The improving national economy has likely helped a number of small business owners improve their outlooks in recent months, and that in turn seems to have led to yet another uptick in hiring by these companies last month.
The total number of new jobs added just by small businesses in June came to 25,000, bringing the total number of new positions in the sector to 405,000 since March 2010, according to the latest Small Business Employment and Revenue Indices from Intuit. In all, that brought employment up 0.12 percent for June, and to an annualized rate of 1.4 percent growth among the roughly 196,000 small businesses surveyed.
However, these improvements were not necessarily reflected in increased revenues, the report said. In fact, there was a decline in this factor of roughly 0.4 percent in May, the latest month examined, though it should be noted that during this time, the construction sector saw revenues climb 0.6 percent.
“The gains in small business employment this month are not as large as last month,” said Susan Woodward, the economist who worked with Intuit to create the indexes. “However this month’s employment gains, paired with the upward revisions for the previous several months, add up to the biggest gains we have seen in small business employment since the recovery began. While overall revenues continued to decline, the construction sector remained stronger and continues to see year-over-year revenue growth at 7.3 percent. Despite these declines, per-business revenue across all industries remains at or above pre-recession levels.”
It is perhaps for these reasons that companies allowed employees to work longer hours and earn more money, the report said. The average monthly compensation for small business employees rose 0.5 percent to the equivalent of $2,721 in June (which equates to about $32,600 annually), while hours ticked up slightly more appreciably, to 108.9 hours from May’s 108.2, an improvement of 0.7 percent. That amounts to an average work week of 25.1-hours and marks the first increase of this size seen since the middle of 2011, even as wages have remained relatively steady over each of the last nine months. The slight boost in this regard may be unsustainable, however, just based on its size.
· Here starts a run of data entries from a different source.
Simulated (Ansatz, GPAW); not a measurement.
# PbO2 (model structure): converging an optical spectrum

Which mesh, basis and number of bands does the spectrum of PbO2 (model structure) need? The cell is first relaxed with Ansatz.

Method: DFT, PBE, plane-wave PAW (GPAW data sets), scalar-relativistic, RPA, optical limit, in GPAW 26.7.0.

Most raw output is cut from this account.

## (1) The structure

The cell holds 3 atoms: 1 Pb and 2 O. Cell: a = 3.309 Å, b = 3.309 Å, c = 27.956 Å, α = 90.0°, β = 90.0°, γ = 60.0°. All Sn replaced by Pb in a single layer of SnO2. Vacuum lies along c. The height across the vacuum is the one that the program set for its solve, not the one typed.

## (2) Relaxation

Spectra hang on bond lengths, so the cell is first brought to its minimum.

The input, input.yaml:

Hiring in some states more robust than others
In all, these Indices keep tabs on hiring practices in 36 states, and this is notable because, despite the increase, spikes were only observed in 10 of them, while one held steady and 25 actually saw hiring drop, the report said. New York saw the largest annual increase in hiring rates at 0.05 percent, though Connecticut, Massachusetts, and Arizona were not far behind at 0.03 percent. Alabama, Florida, Michigan, New Jersey, Oregon, and Texas rounded out the states experiencing improvements, while Colorado was the one that saw hiring remain flat. At the same time, Kansas experienced the largest month-over-month decline in hiring at 0.16 percent.
This may reflect the difficulties in generating revenues during the previous month, though, as the real estate industry may have been hit hardest, the report said. In all, it saw revenues drop 1.1 percent, falling for the second consecutive month. Retailers also seemed to struggle, experiencing a 0.7 percent decline in revenues overall.
Obviously, revenues and the ability to hire will factor into independent companies’ bottom lines when they’re looking to expand, and these will also affect small business insurance needs. In some cases, it may be possible to find more affordable policies for things like general liability insurance or workers’ compensation coverage, and doing so may be a significant boon to these companies.